Man convicted of animal cruelty arrested after failing to show up for court
WARNING: This story contains graphic content that may be disturbing to some
A man convicted of a horrific case of animal cruelty is now in custody.
John Corcoran, 33, failed to show up for court last week to be sentenced, and a warrant was issued for his arrest. He was picked up Thursday.
The details of the cruelty case are alarming.
Corcoran owned a young female pitbull named Diamond, and he allowed her to starve to death in 2015.
At a sentencing hearing in January, the province's chief veterinarian, Dr. Laura Rogers, cried on the stand as she described the state of the dog's body and how it would have suffered.
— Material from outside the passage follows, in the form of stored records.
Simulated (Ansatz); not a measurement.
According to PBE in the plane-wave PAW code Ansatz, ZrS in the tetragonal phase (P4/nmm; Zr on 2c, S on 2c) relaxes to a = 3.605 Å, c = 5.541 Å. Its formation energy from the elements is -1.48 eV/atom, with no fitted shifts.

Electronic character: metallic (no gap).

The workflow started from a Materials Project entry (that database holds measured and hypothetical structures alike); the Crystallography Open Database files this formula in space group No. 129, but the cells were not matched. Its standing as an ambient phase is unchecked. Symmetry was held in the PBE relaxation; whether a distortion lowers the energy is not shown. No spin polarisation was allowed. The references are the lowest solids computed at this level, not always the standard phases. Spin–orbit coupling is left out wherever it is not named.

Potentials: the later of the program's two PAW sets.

"This animal would have been very hungry and very thirsty for quite some time," Rogers said. "They get quite dizzy and weak, and eventually can't walk or lift their head. It's not very pleasant to think about.
"I don't know that I've ever seen an animal this emaciated before, to be honest."
Rogers told the court that emaciation is an end point, where the animal has no more reserves, fat, muscle or otherwise to call upon to sustain its life. She said it could have taken between one and three months to get to that state before it died.
"It was almost like there was no muscle left," she said. "It was skin pulled over bone. Pitbulls have very prominent muscles around their head. They have a really strong bite. There was nothing left. Wasted. Total absence."
Rogers performed an animal autopsy on Diamond, called a necropsy.
"This dog's marrow was actually empty, hollow, completely hollow," she testified. "The animal will attempt to utilize all its tissue, the organs will start to shrink.
"In an Egyptian mummy, I'm sure they do have some fat left in there and some muscle. This dog had nothing."
With her voice dropping, Rogers told the court, "You know, it's not difficult to feed a dog. Buy some dog food. You just need to provide it once a day with something to eat. It's not that difficult."
After listening to Dr. Rogers, Judge James Walsh said to Corcoran, "You tortured that dog. Torture by doing nothing. Do you understand that?"
Corcoran replied, "Yes, your honour."
"Mr. Corcoran, I can tell you I've been here over five years and I've seen some pretty horrific stuff, and this is ranking up there," Walsh said. "How you ever let it get to this is beyond me. Absolutely beyond me. It's inexplicable. Where was your head?"
Corcoran said, "I'm still trying to figure that out, your honour."
Corcoran had pleaded guilty to the cruelty charge and was looking for house arrest. Given that Corcoran had a prior conviction for animal abuse, and the ongoing neglect in this case, Crown prosecutor Robin Singleton suggested eight months in prison and 18 months probation.
Corcoran was in court that day with his pregnant girlfriend, who was just three weeks from giving birth.
Walsh took that into account and said, "Part of me says I should remand you into custody today until I make up my mind on how long your sentence is going to be. I'm not going to do that. I probably should do that."
Walsh set the sentencing date for April 26, 2018, and said, "I'll give you my decision then Mr. Corcoran, but pack your toothbrush because I can tell you there will be some straight jail time. There will be some house arrest, and some probation."
Corcoran didn't show up last week for that court date and now he's facing additional charges for failing to attend court.
He's now slated to be sentenced for the cruelty charge on May 9 and has been remanded into custody.
His lawyer, Tim O'Brien, said that Corcoran would like to deal with sentencing on the new charges on that date as well.
"He could have been sentenced if he had shown up last week," Judge Walsh said.